Sunday, May 31, 2015

Live Complexely.

It feels a little like an insumountable task to write about The Complexity of Belonging, to portray what it means to me, to communicate the effect it had on me. But I feel obligated to try, so here goes.

This piece connected with me on a level that I have never experienced before. The mixture of impeccable acting work and stunning choreography and dancing wove together to  create a piece that shook me to the core. It was an extremely important piece of theater, that beside being meaningful to young people in this world, was also visually stunning and used technology in a integrated and mature way. Seeing this piece lit the dancer fire that still live in me. It was incredible, the dancers at Chunky Move are astounding and the fact that I couldn't tell the difference between the actors and the  dancers is so very impressive to me. When most of the time I see actors doing movement or dance there's a part of me that cringes at the lack of technical skills.

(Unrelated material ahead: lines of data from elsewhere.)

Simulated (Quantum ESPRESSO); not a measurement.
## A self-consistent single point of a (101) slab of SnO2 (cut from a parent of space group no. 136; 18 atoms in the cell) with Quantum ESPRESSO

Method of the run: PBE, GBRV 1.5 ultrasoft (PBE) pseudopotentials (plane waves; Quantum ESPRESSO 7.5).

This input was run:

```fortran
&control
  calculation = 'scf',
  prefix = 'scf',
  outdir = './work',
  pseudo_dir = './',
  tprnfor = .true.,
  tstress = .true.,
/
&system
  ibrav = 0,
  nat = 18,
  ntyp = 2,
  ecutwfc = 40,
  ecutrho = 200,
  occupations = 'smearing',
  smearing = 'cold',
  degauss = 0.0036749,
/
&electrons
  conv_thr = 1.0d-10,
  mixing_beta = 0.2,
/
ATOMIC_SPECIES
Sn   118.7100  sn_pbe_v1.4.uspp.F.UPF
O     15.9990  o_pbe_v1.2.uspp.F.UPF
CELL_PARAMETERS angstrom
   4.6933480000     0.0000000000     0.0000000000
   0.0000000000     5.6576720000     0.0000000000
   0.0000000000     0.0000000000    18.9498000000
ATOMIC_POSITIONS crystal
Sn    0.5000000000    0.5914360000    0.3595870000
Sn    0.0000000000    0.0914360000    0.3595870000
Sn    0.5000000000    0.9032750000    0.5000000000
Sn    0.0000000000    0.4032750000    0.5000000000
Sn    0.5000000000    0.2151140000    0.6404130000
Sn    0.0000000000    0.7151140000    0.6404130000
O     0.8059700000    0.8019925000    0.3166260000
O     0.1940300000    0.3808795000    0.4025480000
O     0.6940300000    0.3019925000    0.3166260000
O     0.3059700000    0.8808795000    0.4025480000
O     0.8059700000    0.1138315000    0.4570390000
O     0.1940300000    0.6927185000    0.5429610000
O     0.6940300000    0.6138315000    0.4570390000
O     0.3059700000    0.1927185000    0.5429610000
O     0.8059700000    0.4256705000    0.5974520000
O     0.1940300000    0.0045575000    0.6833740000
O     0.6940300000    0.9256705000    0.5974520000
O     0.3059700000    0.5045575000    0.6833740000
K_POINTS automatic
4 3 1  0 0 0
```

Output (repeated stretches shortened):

I've always believed that complexity is the most important aspect of life and art and understanding. That everything we see around us is inherently more complex than we could ever imagine and that trying to simplify those things is at least a disservice and at most horrendously offensive. And this piece is about just that. Including thoughts on lonliness and togetherness and pain and understanding and love and what women want from oral sex. It's about life, in a beautiful, messy and dangerous, way that doesn't try to answer any questions that seems more honest than any piece of theater I've seen in a long time. And at its very center it evokes feelings and thoughts about the fact that defining yourself by the people around you doesn't work. And that you can learn and learn and learn about the world and meet people and fall in love and make connections but at the end of the day what you really have is yourself. And it wasn't some bullshit lesson about self-love, its about being able to look at yourself complexly. To not force yourself into a box, to, "Look past the broken pieces."

But if I learned one thing from this performance, it was that this is the sort of work I want to do. And I don't have to choose between dance and acting, and that both parts of me can coexist and create something more beautiful and important than they ever could apart.